More Fun With Chickpeas

Never would I have imagined that we Boeckman-Walker would human residents of Chezbecome consumers of mass quantities of chickpeas. These legumes were unknown foodstuffs to me less than two years ago. Okay, sure, I knew of them, as did the husband, I'm sure, but they were not part of our childhood and early adulthood dietary intake. They're...foreign. And where I grew up, foreign was inaccessible and...bad, according to some folks, morons though they be.

But now chickpeas are a well-loved, familiar sight on our table. Since it's about the legume I can get the husband to eat, I'm always on the lookout for new, tasty chickpea recipes. Thanks to the thoughtful Christmas gift from my sister- and brother-in-law and the culinary wisdom of Madhur Jaffrey, I have another dish to add to the chickapalooza collection.

Easy Chickpea Curry
2 C drained weight canned chickpeas (about 1 lb. 3 oz. canned weight)
2 smallish tomatoes (about 8 oz.), chopped
2" piece of ginger, peeled and chopped
4 garlic cloves, chopped
3-6 fresh hot green chilies, chopped
1 C cilantro tops, chopped
1 T ground coriander
2 t ground cumin
1/2 t ground turmeric
1/2 t cayenne pepper
1 1/4 t salt
3 T corn, peanut or olive oil
1 medium cinnamon stick
5 whole cardamom pods
2 bay leaves
1 C finely chopped onion
2 medium potatoes (about 9 oz.), peeled and cut into 3/4" dice
  1. Drain the chickpeas in a colander.
  2. Put the tomatoes, ginger, garlic, chilies, cilantro, coriander, cumin, turmeric, cayenne and 1 teaspoon of salt in a blender along with 5-6 tablespoons of water.
  3. Blend the ingredients until smooth, pushing them down with a rubber scraper when necessary to improve even blending.
  4. Pour the oil into a wide, lidded, medium-size pan, and set it over medium-high heat.
  5. When the oil is hot, add the cinnamon, cardamom and bay leaves.
  6. Ten seconds later, add the onion and potatoes, then stir and fry for 6 min. or until the onion is lightly browned.
  7. Add the paste from the blender to the pot, then stir for a minute.
  8. Cover the pan, reduce the heat to medium-low and let it cook for 6-7 min., lifting the lid now and then to stir.
  9. Add the chickpeas, the remaining quarter-teaspoon of salt and 1 cup of water, then stir.
  10. Bring the curry to a simmer, cover and cook gently over low heat for 20 min., stirring occasionally.
Yield: 4-6 servings of unknown size

Nutritional Info
I can't provide this information, but I'm sure you could figure it out for yourself. This isn't the most sinful dish every prepared, that's for sure.

The Faudie's Futzings
I've made enough curries over the past two years or so to develop a sense of when things are going right and when things are going horribly wrong. I'm sorry to disappoint you, Gentle Reader, but nothing went horribly wrong with this recipe, which comes from Jaffrey's From Curries to Kebabs: Recipes From the Indian Spice Trail. I ended up with a nicely thickened, very flavorful curry that's quite satisfying.

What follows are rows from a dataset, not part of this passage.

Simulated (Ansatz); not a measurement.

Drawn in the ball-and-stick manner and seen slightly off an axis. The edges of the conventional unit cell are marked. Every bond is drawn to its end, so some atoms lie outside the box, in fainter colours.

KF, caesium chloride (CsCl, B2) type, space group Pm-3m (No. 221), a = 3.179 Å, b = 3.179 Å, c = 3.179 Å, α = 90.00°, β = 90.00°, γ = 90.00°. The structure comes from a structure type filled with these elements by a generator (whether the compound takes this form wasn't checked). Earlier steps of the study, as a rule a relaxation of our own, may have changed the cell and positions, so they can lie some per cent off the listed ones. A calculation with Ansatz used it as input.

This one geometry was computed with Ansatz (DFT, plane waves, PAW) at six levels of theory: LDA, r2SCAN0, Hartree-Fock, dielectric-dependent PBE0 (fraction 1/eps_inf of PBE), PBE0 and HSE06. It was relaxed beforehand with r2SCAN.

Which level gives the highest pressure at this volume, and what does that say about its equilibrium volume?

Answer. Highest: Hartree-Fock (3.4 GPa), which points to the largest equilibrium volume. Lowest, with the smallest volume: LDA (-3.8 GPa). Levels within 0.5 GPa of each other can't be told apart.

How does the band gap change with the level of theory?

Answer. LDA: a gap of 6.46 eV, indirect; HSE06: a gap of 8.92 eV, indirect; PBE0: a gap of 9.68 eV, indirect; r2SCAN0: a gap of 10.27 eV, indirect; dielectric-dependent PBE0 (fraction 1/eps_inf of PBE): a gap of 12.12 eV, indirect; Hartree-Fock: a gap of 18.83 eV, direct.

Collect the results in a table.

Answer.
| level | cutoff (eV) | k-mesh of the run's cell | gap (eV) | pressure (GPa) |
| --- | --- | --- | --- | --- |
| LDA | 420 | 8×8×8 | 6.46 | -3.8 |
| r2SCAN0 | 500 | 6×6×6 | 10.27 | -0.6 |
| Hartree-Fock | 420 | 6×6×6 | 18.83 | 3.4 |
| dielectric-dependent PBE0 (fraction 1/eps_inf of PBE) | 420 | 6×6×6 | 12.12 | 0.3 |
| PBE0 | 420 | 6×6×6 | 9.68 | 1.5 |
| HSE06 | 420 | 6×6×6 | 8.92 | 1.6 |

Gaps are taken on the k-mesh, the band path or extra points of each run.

But yes, Gentle Reader, I did futz:
  • I soaked my own chickpeas--about 2 cups worth. They'd actually been in a container in the 'fridge for about a week, since I'd finished off a big bag of the legumes and then just chilled 'em since the husband had wanted to have some cooked chickpeas on hand to snack on. He never got around to snacking on them, so I put them to use.
  • I used a can of no-salt-added diced tomatoes. I don't feel horrible using them because (a) fresh tomatoes are kind of expensive; (b) fresh tomatoes are not terribly flavorful and (c) I haven't a bloody clue how to select fresh tomatoes.
  • Because I used canned diced tomatoes and their juices, I didn't add the water to the blender. The juice from the can was sufficient for making the paste.
  • I used canned chopped green chilies because I had some on hand--maybe a tablespoon and a half--from another recipe and wanted to use them before they went bad. I'd considered using the diced jalapeño I had in the pantry, but why open a new can when I have leftovers I can use up?
  • I didn't have nearly a cup of cilantro tops, for I had to pick through the dregs of a bunch of the stuff I'd bought at HEB some weeks back to sort the slime from the...leafy. I really ought to find a better way to store cilantro than rinsing it, patting it dry, chopping off a good bit of the stems and then stashing it in a Gladware box in the nonfreezing portion of the 'fridge.
  • I didn't use quite the full amount of cayenne called for. The boy has of late taken to complaining about the food I make being too spicy. Does that actually stop him from eating it? Rarely, but he'll bitch about it beforehand or afterwards like a dried up old biddy with nothing to do but bitch and moan. (Oh hell, my son is turning into my late Graga....)
Jaffrey is right to give this recipe the easy moniker because it is ridiculously easy to put together--if you don't mind dealing with the blender. My blender stays in its box on the top shelf of the pantry since it doesn't get much use, certainly not enough to justify giving it dedicated space on the countertop somewhere. I'm not a huge fan of cleaning the thing up because...well, I'm lazy.
I'm sure I could somehow pulverize the ingredients into the masala (for that's what the paste is, a masala) using brute force, some kitchen utensil and a large bowl--but, really, why go to that hassle when you can use the blender and probably clean it up in the time it would take you to even start to get to the paste consistency using brute force?

The potatoes, in my opinion, could be reduced in the recipe, especially since a person's more likely than not to eat the curry atop some rice, but I'm not a big fan of potatoes. The boys, however, seemed to enjoy them, especially the husband. He likes aloo matter but hates the peas that are part of that dish. With this curry, he gets tasty potatoes and a variety of pea he'll actually eat. And any time I can get the husband to eat legumes, I consider that a culinary miracle.

24 January 2010

Sweets Fit for a Deity

Y'know what's great about Ganesh, Gentle Reader? A lot of things.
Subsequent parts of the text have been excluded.